Meanwhile the overall objective of the SADA-Asongtaba Guinea Fowl Project is to train and establish 1,500 beneficiaries out of the 5.2 million projected population of the three regions of the North as well as the northern parts of Brong Ahafo and Volta Regions. Essentially, the broad objective of the guinea fowl out grower’s project is to organize and empower the youth of the SADA Zone to adopt modern methods for increased guinea fowl production as a strategy for sustainable socio-economic development. 

The project seeks to develop skills and interest of 1,500 unemployed youth in all stages of guinea fowl production and marketing value chain through quality and practical training by the end of 2015. It seeks to implement a comprehensive ‘Production Village Out grower’ concept that will provide available and productive jobs for 1,500 beneficiaries in the SADA Zone.

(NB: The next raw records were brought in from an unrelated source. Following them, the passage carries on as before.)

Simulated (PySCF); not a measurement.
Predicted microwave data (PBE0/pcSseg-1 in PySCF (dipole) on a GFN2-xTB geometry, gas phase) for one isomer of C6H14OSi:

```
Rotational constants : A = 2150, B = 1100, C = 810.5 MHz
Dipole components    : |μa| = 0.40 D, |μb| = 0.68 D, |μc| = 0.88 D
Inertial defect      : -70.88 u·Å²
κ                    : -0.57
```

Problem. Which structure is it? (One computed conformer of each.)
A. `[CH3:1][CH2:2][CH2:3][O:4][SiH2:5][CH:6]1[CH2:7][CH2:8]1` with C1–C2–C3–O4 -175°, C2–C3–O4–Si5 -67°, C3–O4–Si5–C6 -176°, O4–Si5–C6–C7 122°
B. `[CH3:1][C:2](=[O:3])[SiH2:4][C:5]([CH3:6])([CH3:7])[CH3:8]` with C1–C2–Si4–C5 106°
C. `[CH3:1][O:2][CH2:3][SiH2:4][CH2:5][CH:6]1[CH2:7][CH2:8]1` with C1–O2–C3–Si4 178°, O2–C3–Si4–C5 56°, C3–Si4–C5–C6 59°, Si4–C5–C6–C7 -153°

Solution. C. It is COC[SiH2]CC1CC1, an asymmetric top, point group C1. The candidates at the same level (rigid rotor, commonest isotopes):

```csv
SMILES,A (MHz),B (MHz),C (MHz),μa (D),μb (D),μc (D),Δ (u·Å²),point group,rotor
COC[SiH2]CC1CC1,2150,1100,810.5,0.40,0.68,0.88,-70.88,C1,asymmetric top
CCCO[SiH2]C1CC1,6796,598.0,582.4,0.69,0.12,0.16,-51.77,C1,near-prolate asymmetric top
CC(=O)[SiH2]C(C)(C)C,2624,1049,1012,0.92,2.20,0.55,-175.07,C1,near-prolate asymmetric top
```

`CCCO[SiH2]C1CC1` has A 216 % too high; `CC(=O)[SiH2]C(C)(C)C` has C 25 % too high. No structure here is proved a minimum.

It also seeks to produce approximately 3million birds annually (that is annual output of 2,000 birds per beneficiary) for both local and international markets. Additionally, the project will assist these beneficiaries to deliver quality products not only for the local market but the global market place, hence, ensuring Ghana becomes a leading exporter of guinea fowl and guinea fowl products. 

The project will further ensure that guinea fowl meat and products substitute imported poultry products which in most cases pose a negative nutritional value to the Ghanaian populates.

Construction Of SADA-Asongtaba Guinea Fowl Farms Near Completion



CEO, SADA-Asongtaba GFPMCL
Five ultramodern nucleus farms currently under construction at different locations as part of the implementation of the SADA-Asongtaba Guinea Fowl Project in the Northern Savannah Ecological Zone (NSEZ) are nearing completion.  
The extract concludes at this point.